As a child, I watched Sha Na Na’s syndicated TV variety show. In a lot of ways, they were a whitebread/ wholesome version of KISS. This was in the Dollar pile. It was originally a double album, but there was only one here when I bought it. Furthermore, the gatefold sleeve was torn out.
Sha Na Na formed from an a cappella group in 1969. Their EIGHTH live performance was Woodstock. This blows my mind. Think about it. They were second to last, playing in the a.m. before Hendrix after playing seven shows. According to the drummer, they were paid $350. And to think, they had to at least split that 12 ways. A wise person once told me the ideal size for a band is three members for this reason alone. Back closer to the point, their performance was referenced in the Simpsons when Grandpa Simpson went to Woodstock. However, his sign is totally inaccurate. John “Bowzer” Bauman joined the band about a year later. It should be noted that there is no mention of Bowzer or his involvement in the band on the current Sha Na Na website.
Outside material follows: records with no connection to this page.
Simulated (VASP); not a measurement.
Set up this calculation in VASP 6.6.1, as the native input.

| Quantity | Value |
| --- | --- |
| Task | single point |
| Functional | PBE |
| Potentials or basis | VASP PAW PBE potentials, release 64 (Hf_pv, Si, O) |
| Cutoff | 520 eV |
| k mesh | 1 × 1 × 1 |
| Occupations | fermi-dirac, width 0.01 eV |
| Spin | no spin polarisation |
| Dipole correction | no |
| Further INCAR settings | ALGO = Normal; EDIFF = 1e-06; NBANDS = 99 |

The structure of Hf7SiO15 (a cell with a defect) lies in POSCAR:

On a side note, Bowzer, I understand, was instrumental in the passage of the Truth in Music Act which guarantees that a touring act has at least one original member. So when you see the Coasters, you can rest assured that there is at least one original member. Which is odd, since Bowzer is not an original member of Sha Na Na. Both Bowzer and Sha Na Na still separately gig here and there.
The first few times I listened to this, in all honesty, I was a little disappointed with this purchase. If you Youtube the band and watch some of their performances (Woodstock for example), you can tell they are a highly visual band. I am not saying this is bad music, but I definitely feel like I am missing something by listening to the record. There is a more vibrant energy to the live tracks as compared to the studio ones. But still, without the three gold suits, the rest of the band in greaser suits, and the choreography, I can’t shake the feeling that I am getting shorted something. Some of the hostility went away after a few listens but again, missing the visual aspect of it. Check out the video below done about the same time as the album. Don’t ask about the spitting. I do not understand it myself.
For a sample, I choose a studio and a live song. For the Studio song, I chose “Pretty Little Angel Eyes” as it is upbeat and showcases the different vocals in the band. For the Live Track, I chose “Rock N Roll is here to Stay”. I always thought there was some brutal honesty in such a radical statement in the original version. When Johnny Cash sings for the beaten and broken down, you believe him. When Dylan says he ain’t going to work on Maggie’s Farm no more, you know believe him. When Wesley Willis tells you to go lick a reindeer’s smelly ass, you know he means it. Likewise, I believe that Danny and the Juniors are sincere when they state that they don’t care what people say, Rock and Roll is here to stay. Or maybe I am just too impressionable and listen to anybody. Anyway, this version has great intro, bleeped out for censorship ( which was the custom at the time).
All things considered, I give this record a satisfactory rating, although I would prefer to watch the Youtube videos.